Question

For the following equilibrium reaction,

$N_2{O}_4\left(g\right)\rightleftharpoons 2N{O}_2\left(g\right)$

$N{O}_2$ is $50\%$ of the total volume at a given temperature. Hence vapour density of the equilibrium mixture is:

• A. $34.5$
• B. $25.0$
• C. $23.0$
• D. $20.0$

Answer 1

The correct option is A $34.5$

Let's assume total moles of mixture $({NO}_2+N_2{O}_4)$ is $100$.

According to the given data,

$50\%$ by volume contains 50 moles of $N{O}_2$ in the mixture ($\because$ Volume is constant)

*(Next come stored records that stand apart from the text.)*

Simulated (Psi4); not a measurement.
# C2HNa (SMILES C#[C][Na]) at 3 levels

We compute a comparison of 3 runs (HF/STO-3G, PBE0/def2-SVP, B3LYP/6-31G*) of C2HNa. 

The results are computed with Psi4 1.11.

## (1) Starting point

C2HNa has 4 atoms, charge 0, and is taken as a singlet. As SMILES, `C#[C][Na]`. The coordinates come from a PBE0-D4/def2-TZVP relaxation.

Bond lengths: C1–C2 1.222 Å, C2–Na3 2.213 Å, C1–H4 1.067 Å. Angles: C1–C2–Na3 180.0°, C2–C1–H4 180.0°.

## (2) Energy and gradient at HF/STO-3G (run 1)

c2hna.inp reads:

Similarly moles of $N_2{O}_4$ present in the mixture= 50 moles

Molar mass of ${NO}_2$ is $46gm/mol$.

Molar mass$N_2{O}_4$ is $92gm/mol$.

Total mass of the mixture $=(50\times 46)+(50\times 92)$ gm

molecular mass of mixture $=2\times V.D$ ($V.D=$ Vapour density)

$=2X$.

$\frac{\text{Total mass of the mixture}}{\text{Total moles of the mixture}}=\frac{(50\times 46)+(50\times 92)}{100}=2X$

$X=34.5$ $\Rightarrow$ Vapour density is $34.5$.

Option A is the correct answer.